Playing career: 18 seasons, 1943 & '47-63 -- *Brooklyn/Los Angeles Dodgers 1943 & '47-61, New York Mets 1962-63.
Standout season: 1954 (.304/.373/.579, 106 runs, 176 hits, 42 HR, 130 RBI, 141 OPS+.)
Other noteworthy seasons: 1951, 1952, 1953.
Career highlight stat: 370 HR.
Honoraria and statistical crowns: eight All-Star selections, three NL Gold Gloves at first base (1957-59), games played twice. Member of two World Series champion teams (1955, 1959) and five other NL champions (1947, '49, '52-53, '56). Jersey #14 retired by the Mets.
BBWAA voting: 15 ballots, peaking at 63.4% (on his final ballot).
VC voting: 2003, 61.7% (highest return); 2005, 65.0% (tied for highest return); 2007, 61.0%.
Baseball bonus points: Hodges was a manager for nine seasons with the Senators and Mets, bringing home the 1969 World Series championship to Queens. Once hit four homers in one game, 1950.
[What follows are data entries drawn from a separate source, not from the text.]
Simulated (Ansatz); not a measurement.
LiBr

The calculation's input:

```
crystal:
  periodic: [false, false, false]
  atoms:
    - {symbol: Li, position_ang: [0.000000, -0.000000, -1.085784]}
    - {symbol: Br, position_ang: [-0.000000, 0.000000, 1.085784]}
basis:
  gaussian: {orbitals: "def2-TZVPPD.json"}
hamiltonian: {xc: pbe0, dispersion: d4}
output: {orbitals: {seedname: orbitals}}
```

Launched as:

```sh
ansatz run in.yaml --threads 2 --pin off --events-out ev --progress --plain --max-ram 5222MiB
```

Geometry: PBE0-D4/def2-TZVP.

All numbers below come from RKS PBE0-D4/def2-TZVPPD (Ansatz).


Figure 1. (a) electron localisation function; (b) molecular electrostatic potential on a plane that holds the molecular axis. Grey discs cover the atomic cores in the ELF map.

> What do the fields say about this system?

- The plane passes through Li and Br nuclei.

No matter how I look at Hodges, I just cannot see greatness. He's close, yes, but so have been a lot of other guys. The 1969 championship is a huge bonus, but this is a player ballot, so that doesn't really count; and besides, the rest of his managerial career was pedestrian. Granted there's only so much anyone can do with an expansion team, but his other Mets seasons were nothing special -- that 1969 team was lightning in a bottle. I consider Hodges to be, after Santo (whose case may be redressed this time), The Best Player Not In The Hall. It has to be someone, and Hodges is an ideal office-holder.
He likely will get a plaque someday, more on the basis of his entire career and contributions to baseball than for any one role. This happens, and I'm okay with it. But assessing him as a player, for me he falls just short.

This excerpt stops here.